On her latest album I Want The Door To Open, Lillie West, the songwriter behind Lala Lala, tackles the challenging task of articulating what it feels like to lose a sense of one’s real self, particularly familiar to the many of us who spend time creating a variety of alternate selves on the internet. 

While the album’s first single, “DIVER,” a straightforwardly structured verse/chorus/verse/chorus pop song, sounds like a natural next step from Lala Lala’s previous guitar-heavy album The Lamb, the second single, “Color of the Pool,” marks a distinct departure. It’s rooted in a fast, beeping synthesizer line that sounds slightly off-beat with the melody. Clocking in at only 2:22 minutes, “Color of the Pool” is filled with sonic surprises, ending with a startling saxophone solo. The line “I’m feeling multiplied, feeling far away from what I need,” sets up a theme consistent throughout the rest of the album: the sense of having an abundance of other selves, none of which feel quite like the real one.

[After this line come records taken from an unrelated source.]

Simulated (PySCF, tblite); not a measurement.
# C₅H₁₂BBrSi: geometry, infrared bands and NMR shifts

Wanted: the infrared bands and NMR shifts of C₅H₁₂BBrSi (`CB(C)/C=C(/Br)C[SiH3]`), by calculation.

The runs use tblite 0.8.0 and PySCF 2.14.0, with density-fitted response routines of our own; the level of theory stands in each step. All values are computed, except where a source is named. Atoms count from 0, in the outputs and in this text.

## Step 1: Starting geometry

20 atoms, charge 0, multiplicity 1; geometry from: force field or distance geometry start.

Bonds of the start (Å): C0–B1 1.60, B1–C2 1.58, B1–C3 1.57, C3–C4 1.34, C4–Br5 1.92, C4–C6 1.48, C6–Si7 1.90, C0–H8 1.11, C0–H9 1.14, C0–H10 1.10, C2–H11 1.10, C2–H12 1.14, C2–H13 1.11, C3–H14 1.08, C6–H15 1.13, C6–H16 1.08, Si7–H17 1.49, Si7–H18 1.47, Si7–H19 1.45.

Many of the songs on the album grapple with this idea to a certain extent, using an impressive array of structures and styles to do so. In the first verse of “Prove It,” West sings, “Living like you’re on the screen/I’m looking for the real, real thing,” backed by only a guitar line in an unusually sparse moment for the album. In the following synth-drenched “Castle Life,” she continues to yearn for the real, singing, “I wish that I could see/What’s right in front of me/Which reality/Is actuality.” 

While I Want The Door To Open is largely an examination of the loss of self in a fantasy world, it’s making was very much rooted in the collaborative, real world. Co-produced by Yoni Wolf of WHY?, the album features a variety of other artists including Ohmme, Kara Jackson, Benjamin Gibbard, and Sen Morimoto, who are real life friends of West’s. Their distinctive contributions provide a warm contrast to the record’s themes of disconnectedness. 

It’s not until the final song on the album, “Utopia Planet,” that Lala Lala arrives in a world that is real and whole. In Lala Lala’s utopia, “Everything is here, here/In real time no mirror, no mirror.” I Want The Door To Open compellingly and effectively examines the feelings of losing a sense of self in a fantasy world, but ultimately doesn’t submit to them.